Long post, without any pictures, but I have so much to say about all this and am hoping to keep myself honest and open by just blogging about my weight loss experience.  Things I have on the roster to discuss: shopping lists for meal plans (rough drafts!?!  Yeah, I went there), fad diets, diet pills/supplements, "clean" eating, and of course, the condition that affects my weight most of all (other than my own willpower), my hypothyroidism.  I'll close with the decision I made this morning to weigh in every. single. morning.  When I lost a lot of weight last time around, I was weighing myself daily to monitor changes.  I want to recreate that experience as much as possible so I can achieve those results.

I'M GETTING MY BODY BACK!  NO IFS, AND, BUTS, MAYBE'S, WISHING, HOPING, PRAYING, DREAMING, EXCUSES OR CRYING.  In the words of Yoda, "Do, or do not. There is no try."  I'm not going to try, I'm just going to do, because I have to.

I'll check in again soon.  Until then--

Tuesday, June 26, 2012

Days 1 and 2 of the path to fitness!

Since I graduated this weekend, I now have free time to throw myself into fitness and getting healthy again.

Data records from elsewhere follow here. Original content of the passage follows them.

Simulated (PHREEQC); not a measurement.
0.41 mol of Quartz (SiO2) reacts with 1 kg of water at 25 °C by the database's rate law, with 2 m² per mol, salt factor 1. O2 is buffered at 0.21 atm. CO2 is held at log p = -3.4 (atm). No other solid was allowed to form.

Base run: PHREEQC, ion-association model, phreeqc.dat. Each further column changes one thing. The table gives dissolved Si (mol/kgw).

Almost two years ago, I worked my ass off (literally) to lose weight and get in shape. By the time I started this blog, I was as small as I had been since I was a freshman in high school, and feeling great. Then, I got pregnant.

Don't get me wrong--Tristan is THE greatest thing to ever happen to me, but I'd be lying if I didn't say he came at about the worst possible time in my weight loss program. I was so close to finding a maintenance program to use, and then I got the shock of a lifetime.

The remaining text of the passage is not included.